Sam Wilkes, Craig Weinrib, Dylan Day
Label: Leaving
Genre: Highlights, Record of the Week, Experimental, Rock, Psych
$32.99
Out of stock
Audiopile Review: Fresh off The Doober, his newest collaborative effort with longtime pal Sam Gendel (also in this week), Sam Wilkes forges a new trio alongside drummer Craig Weinrib and guitarist Dylan Day. Pushing into a relaxed rural psychedelia that is far less knotted than his work with Gendel, the trio feel unhurried across the album’s contemplative thirty minutes. While they take on a few standards—Jobim’s “How Insensitive” and folk funeral hymn “When I Can Read My Title”—nudging them skywards with a breezy effortlessness, it’s the improvised movements here that bear the most delectable fruits. From the hushed opener of “Standing In The Doorway”, replete with the interplay between yawning slide guitar and slack bass groove, or the glassy stringed tones and hypno-percussion of “Rain”, the trio inhabit a slightly stoned, easy going blend of jazz, folk and psych that draws on everything from The Grateful Dead’s country-rock era to the dusty jams of early MV + EE. Recorded outdoors in Southern California with a ponderous view, the record has a lo-fi warmth elevates with an ethereality that likely would have been hard to capture in the confines of a studio. A lovely album that’s arrived just in time for us to watch the leaves change colours.
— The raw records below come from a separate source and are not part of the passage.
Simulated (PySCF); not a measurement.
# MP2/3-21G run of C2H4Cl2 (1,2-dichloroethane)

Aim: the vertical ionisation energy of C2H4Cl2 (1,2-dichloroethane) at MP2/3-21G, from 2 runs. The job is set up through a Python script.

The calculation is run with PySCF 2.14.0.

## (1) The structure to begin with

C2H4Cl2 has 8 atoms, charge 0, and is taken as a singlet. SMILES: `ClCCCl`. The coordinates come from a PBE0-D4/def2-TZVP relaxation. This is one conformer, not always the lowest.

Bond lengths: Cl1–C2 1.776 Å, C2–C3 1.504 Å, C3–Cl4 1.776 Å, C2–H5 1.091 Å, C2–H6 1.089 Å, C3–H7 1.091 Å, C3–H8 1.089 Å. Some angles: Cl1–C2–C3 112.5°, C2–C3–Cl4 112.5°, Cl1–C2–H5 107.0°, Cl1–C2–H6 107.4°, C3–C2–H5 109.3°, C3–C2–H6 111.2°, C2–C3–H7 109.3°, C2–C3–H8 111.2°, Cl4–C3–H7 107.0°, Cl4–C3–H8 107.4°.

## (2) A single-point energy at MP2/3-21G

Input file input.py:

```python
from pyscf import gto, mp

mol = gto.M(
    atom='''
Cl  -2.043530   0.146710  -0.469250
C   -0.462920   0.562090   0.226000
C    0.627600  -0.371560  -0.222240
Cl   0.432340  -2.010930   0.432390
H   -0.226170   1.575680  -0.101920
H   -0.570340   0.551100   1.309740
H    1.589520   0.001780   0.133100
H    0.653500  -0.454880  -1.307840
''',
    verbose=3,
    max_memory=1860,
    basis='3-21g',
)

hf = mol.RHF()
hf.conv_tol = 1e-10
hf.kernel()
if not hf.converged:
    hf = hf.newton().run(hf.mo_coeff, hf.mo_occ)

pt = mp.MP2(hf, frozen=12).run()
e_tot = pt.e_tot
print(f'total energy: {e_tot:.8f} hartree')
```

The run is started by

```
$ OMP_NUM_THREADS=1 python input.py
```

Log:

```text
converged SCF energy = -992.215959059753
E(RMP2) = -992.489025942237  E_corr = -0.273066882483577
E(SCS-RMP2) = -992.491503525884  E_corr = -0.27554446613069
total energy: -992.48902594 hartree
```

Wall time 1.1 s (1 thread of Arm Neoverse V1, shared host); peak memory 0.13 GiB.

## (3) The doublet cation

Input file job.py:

Most of this recording was made during a single early evening in Southern California, outdoors, with the San Bernardino Mountains in view.
Sam Wilkes played bass guitar, Craig Weinrib played trap drums, and Dylan Day played electric guitar.
Eight months after that dusk recording session, the trio reconvened to capture a few more pieces. Wilkes wanted to hear Dylan play a Jobim melody (How Insensitive), Dylan wanted to hear Craig play a funeral march (When I Can Read My Titles Clear), and Craig wanted to play nice and gentle.
The resulting record, a document of an initial and seemingly fated musical encounter, conveys the ease and the intensity of the trio’s chemistry. Their shared sonic affinities, while essential to the record’s sound, feel secondary to the integrity, confidence, and mutual regard that suffuse each note and every beat.
Atop standards, folk songs, and hymns, Wilkes, Weinrib, and Day unfurl a series of cascading improvisations. Joyful and precise music.
Sam Wilkes is from Westport, Connecticut and lives in Los Angeles, California. Craig Weinrib is from New York and lives in New York. Dylan Day is from Fletcher, Vermont and lives in Los Angeles, California.